About the XPath Processor

The XML editor in Stylus Studio supports both the W3C XPath 1.0 Recommendation and the W3C XPath 2.0 Working Draft of November 2003. By default, Stylus Studio uses its XPath 1.0 processing engine. You can select the XPath 2.0 processing engine by clicking the v.2 icon ( )in the XML editor tool bar.

As an overview of the XPath processor, this section provides the following information:

For additional information about XPath see http://www.w3.org/TR/xpath and http://www.w3.org/TR/xpath20 .

Where You Can Specify Queries

When you use Stylus Studio, you specify queries as values of match and select attributes in stylesheets. In this way, you use queries to select the nodes you want to transform and query.

You can also specify a query at the top of an XML document window. In the Query Output window, Stylus Studio displays the result of the query.

About XPath

XPath is a notation for retrieving information from a document. The information could be a set of nodes or derived values.

XPath allows you to identify parts of an XML document. In addition, a subset of XPath allows you to test whether or not a node matches a particular pattern. XPath provides Boolean logic, filters, indexing into collections of nodes, and more.

XPath is declarative rather than procedural. You use a pattern modeled on directory notation to describe the types of nodes to look for. For example, book/author means find all author elements that are contained in book elements.

XPath provides a common syntax for features shared by Extensible Stylesheet Language Transformations (XSLT) and XQuery. XSLT is a language for transforming XML documents into XML, HTML, or text. XQuery builds on XPath and is a language for extracting information from XML documents.

The basic syntax for XPath mimics the Uniform Resource Identifier (URI) directory navigation syntax. However, the syntax does not specify navigation through a physical file structure. The navigation is through elements in the XML tree.

Benefits of XPath

XPath is designed for XML documents. It provides a single syntax that you can use for queries, addressing, and patterns. XPath is concise, simple, and powerful. XPath has many benefits, as follows:

  • Queries are compact.
  • Queries are easy to type and read.
  • Syntax is simple for the simple and common cases.
  • Query strings are easily embedded in programs, scripts, and XML or HTML attributes.
  • Queries are easily parsed.
  • You can specify any path that can occur in an XML document and any set of conditions for the nodes in the path.
  • You can uniquely identify any node in an XML document.
  • Queries return any number of results, including zero.
  • Query conditions can be evaluated at any level of a document and are not expected to navigate from the top node of a document.
  • Queries do not return repeated nodes.
  • For programmers, queries are declarative, not procedural. They say what should be found, not how it should be found. This is important because a query optimizer must be free to use indexes or other structures to find results efficiently.
  • XPath is designed to be used in many contexts. It is applicable to providing links to nodes, for searching repositories, and for many other applications.

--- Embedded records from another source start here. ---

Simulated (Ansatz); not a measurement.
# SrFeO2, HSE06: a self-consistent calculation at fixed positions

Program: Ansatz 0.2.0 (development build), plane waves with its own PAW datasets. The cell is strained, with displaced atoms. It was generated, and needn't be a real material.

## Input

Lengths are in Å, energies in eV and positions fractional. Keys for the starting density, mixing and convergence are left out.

When you define a query, keep in mind that XML data can be represented as a tree. A tree is a hierarchical representation of XML data. The root node is the top of the tree. Each element, attribute, text string, comment, and processing instruction corresponds to one node in the tree. A tree also shows the relationships among the nodes. For more information on tree structure, see Tree Representation of a Sample XML Document.

Internationalization

Queries can contain non-Latin characters.

Restrictions on Queries

XPath is a language for selecting existing XML data; it does not perform manipulation (like sorting) or construction of different XML structures. To perform such operations, you need to use the language that is hosting XPath, XSLT or XQuery, for example.

You cannot query non-XML data. If you query a document that does not contain XML-formatted data, Stylus Studio displays an error message that informs you that the queried text is not XML.